Suggestion
Closed this issue · 2 comments
dotRData commented
It would also be great to have outlier removal/imputation based on the columns
- 6 σ
trainData[, `:=`(mean_dv = mean(dv), sd_dv = sd(dv))]
trainData <- trainData[dv >= (mean_dv - (6*sd_dv)) & (dv <= mean_dv + (6*sd_dv))]
trainData[, c('mean_dv', 'sd_dv'):=NULL]
- percentile
removeOneOutliersFunc <- function(trainData, colName, outlierVec = c(0.0001,0.9999)){
vec <- trainData[[colName]]
values <- as.numeric(quantile(vec, outlierVec, na.rm = TRUE))
trainData <- trainData[vec >= values[1] & vec <= values[2]]
return(trainData)
}
ELToulemonde commented
Great idea.
I was thinking on building a bunch of statistical functions to complete this package.
Those would absolutly go into this category.
I guesss I will create a project for this part.

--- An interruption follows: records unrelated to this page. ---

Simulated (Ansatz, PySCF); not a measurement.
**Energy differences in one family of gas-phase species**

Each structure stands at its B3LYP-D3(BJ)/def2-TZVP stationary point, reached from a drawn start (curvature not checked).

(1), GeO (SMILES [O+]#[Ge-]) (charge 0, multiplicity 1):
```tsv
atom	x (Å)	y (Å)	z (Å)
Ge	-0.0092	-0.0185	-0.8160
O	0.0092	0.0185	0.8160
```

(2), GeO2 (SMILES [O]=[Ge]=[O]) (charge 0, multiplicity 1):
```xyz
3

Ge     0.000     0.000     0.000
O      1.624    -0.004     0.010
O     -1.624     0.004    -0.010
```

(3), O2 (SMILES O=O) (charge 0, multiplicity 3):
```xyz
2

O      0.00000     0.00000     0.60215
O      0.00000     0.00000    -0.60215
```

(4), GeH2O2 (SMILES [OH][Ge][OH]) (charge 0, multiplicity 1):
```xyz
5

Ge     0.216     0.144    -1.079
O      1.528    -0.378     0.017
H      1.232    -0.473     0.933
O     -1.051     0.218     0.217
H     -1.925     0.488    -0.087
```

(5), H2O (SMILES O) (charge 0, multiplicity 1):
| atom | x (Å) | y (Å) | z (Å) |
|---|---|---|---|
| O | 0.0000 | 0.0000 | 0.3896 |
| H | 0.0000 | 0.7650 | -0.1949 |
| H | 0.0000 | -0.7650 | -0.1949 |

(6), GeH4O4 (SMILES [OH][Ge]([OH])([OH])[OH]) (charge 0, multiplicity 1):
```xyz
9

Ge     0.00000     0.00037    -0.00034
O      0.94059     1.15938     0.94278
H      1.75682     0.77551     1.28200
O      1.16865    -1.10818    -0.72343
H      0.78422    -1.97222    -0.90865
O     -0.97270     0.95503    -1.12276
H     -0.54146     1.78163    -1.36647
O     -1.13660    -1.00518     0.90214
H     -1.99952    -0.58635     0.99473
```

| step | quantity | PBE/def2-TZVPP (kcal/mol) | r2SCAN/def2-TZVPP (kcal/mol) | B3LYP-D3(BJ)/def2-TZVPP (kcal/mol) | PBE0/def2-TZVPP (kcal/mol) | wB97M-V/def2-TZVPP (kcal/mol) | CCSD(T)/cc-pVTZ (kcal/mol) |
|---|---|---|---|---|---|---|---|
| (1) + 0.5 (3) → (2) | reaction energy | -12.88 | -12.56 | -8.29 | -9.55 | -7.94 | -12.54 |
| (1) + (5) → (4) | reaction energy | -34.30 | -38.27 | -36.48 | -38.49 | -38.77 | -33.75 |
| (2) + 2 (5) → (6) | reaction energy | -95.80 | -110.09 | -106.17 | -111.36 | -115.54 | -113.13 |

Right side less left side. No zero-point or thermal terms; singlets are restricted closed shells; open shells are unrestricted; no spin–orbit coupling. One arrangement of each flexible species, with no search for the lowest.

Any ideas of statistical functions to filter/preprocess data are welcomed.
ELToulemonde commented
Hi,
Functions remove_sd_outlier
, remove_percentile_outlier
, remove_rare_categorical
have been implemented and will be available in next cran release.
Feel free to test them, check if they are helpfull and suggest any form of improvements.
I close,
Thanks.
Emmanuel-Lin